The worst offender is the fight against a grenade gun-toting maniac who seems to be Wolverine's long-lost Irish cousin. Wielding a machine gun and filling his head with a hundred bullets won't put him down, but it might actually stagger the guy; all the while, his grenade launcher can instantly kill you. He's not made of liquid metal, isn't wearing fancy power armor or the newest duds to make the rounds among private military contractors nowadays, but he might as well be. You can expect to relive this wonderful moment several more times, since he can take more damage than the exploding cars you were able to destroy several levels before. Blowing up a car next to him won't faze him much, either, but it will screw you up if you're nearby, since his tailor is apparently better than the one who supplied your gear.

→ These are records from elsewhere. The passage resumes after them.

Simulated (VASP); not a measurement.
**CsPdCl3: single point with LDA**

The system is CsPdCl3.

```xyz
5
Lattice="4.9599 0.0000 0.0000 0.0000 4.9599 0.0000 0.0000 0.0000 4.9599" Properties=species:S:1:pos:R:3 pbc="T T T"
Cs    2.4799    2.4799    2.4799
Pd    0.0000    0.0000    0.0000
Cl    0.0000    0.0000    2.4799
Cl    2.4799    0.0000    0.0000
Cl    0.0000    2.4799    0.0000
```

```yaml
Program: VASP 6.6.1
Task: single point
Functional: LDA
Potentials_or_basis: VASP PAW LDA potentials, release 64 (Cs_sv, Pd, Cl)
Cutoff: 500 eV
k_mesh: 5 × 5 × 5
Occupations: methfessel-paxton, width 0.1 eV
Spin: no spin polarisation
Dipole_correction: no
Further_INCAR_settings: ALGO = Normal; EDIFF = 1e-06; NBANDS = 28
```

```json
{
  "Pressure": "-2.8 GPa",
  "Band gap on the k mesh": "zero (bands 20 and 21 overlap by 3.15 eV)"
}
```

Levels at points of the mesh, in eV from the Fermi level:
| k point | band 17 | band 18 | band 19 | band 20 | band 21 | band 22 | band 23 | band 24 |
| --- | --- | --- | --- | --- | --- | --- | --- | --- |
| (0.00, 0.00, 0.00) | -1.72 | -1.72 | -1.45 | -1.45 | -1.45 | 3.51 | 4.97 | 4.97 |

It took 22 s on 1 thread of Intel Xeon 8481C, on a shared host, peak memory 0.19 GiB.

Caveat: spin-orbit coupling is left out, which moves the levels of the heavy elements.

Several other issues scattered throughout the production had also crushed whatever hopes I had that Payback would become more than a mediocre shooter. Cut scenes are poorly acted out in-game and fail to give any depth, making me silently wish for Black's live-action interludes. One level sticks you in a brothel as you track down a lead and apparently, it isn't unusual for clients to carry a small arsenal with them into the bedroom. Another scene has you chase down a fleeing mercenary while riding a truck. The only problem is, who is driving the truck?! It isn't you, unless you're using the Force. There are one or two promising stages, though, that hint at something that could have been great, such as the first level that pits you against enemies in a desert town or the chaos of a prison break in the middle of the jungle before heading back to the uninspiring action.
Online play fares a bit better, and Payback is loaded with a generous number of multiplayer achievements that you can collect. Up to 12 players can duke it out in game types, such as your usual Deathmatching, Capture the Flag, Elimination matches and Demolition, which pits two teams against each other in a race to blow up each other's base first. Unfortunately, a tiny selection of maps and occasionally laggy performance can hurt the fun that you might have, although it was easy to find a few servers on which to play. Much of this experience can come off as Modern Combat lite, however, right down to the desperation death maneuver where you can whip out your pistol and gun down your foe before he realizes you aren't quite dead yet.
It's impossible to recommend Soldier of Fortune: Payback to new players or fans of the series, like me, who have been waiting for a sequel since Double Helix on the PC, especially when titles such as Call of Duty 4 are available for the same or similar price and deliver a far better experience in every way. Payback's gore over gameplay bulletfest is a bitter disappointment on several levels from a story that's MIA, voice acting that sounds phoned in, shotgun snipers and android-like bosses with titanium craniums. It's a terrible way for a promising series to end up in its debut for the next generation, that instead of at least in pretending to be COD4's bloodier cousin, Payback comes off more as the black sheep about whom no one wants to talk.